2. For Real This Time
After a traumatizing event at the end of eighth grade, Maggie Fitts , less affectionately referred to by her classmates as “Maggie Doesn’t Fitts,” is determined to lose weight – for real this time. When she meets Parker Williams, she’s even more determined to lose the weight. If she can pull this off, just maybe she can start high school with a new body and a new boyfriend.
But then Maggie’s parents give her news that threatens to destroy not only her diet but also her way of life. Will she find the strength to deal with her problems and stick with her diet, or will she succumb to the sadness that threatens to overwhelm her? And is losing weight even that important anymore?
3. Alone (working title)
In 2018, Congress passed what have come to be known as the Family Values amendments. The Personhood Amendment declares that life begins at conception and ends at natural death. The Marriage Amendment declares that marriage is between a man and a woman. It further states that only married couples can adopt children. As a result, half of all children are raised in overcrowded orphanages, anxiously awaiting the day they turn 18 and are released on their own without anyway to go.
Lucy Higgins has one year before she turns 18 and becomes yet another homeless orphan. Her only hope of salvation is the Exxmart Motors Lottery. Eligible students get to enter the Lottery, and four lucky winners – one from each of the four schools in the Atlanta region – get to go Etherton Academy, the prestigious private school uptown. Students at Etherton get a full scholarship to college, and Lucy knows that if she can just get in, she will have a chance at a real life.
But life’s not that simple. Just when things are finally starting to turn around for her, she gets news that threatens to undo everything she’s worked for the past seventeen years. Can she find a way out of the situation, or will she end up like every other teenage girl she’s ever know – cold and alone?

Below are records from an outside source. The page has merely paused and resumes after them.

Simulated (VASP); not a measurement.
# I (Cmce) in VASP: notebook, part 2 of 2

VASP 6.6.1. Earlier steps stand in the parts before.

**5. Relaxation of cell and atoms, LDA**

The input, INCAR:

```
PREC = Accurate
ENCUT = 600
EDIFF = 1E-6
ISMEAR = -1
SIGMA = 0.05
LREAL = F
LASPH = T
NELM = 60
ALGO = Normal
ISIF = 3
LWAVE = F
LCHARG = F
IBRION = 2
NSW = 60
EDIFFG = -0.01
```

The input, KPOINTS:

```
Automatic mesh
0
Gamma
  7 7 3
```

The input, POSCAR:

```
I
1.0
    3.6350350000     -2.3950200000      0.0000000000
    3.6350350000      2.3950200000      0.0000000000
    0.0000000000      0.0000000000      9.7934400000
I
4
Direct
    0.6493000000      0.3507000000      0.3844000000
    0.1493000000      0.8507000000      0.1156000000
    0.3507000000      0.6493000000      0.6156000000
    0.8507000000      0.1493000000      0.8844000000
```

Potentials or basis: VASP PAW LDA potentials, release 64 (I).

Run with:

I’m not sure how successful I’ll actually be this month, but I’m hoping to get first drafts written for each of these novels. My plan is to finish these drafts and then spend a good portion of next year editing them. I think that was part of my problem this year – I was so focused on getting first drafts finished that I never finished editing anything. That’s going to change next year.
Less than eleven hours until NaNo starts!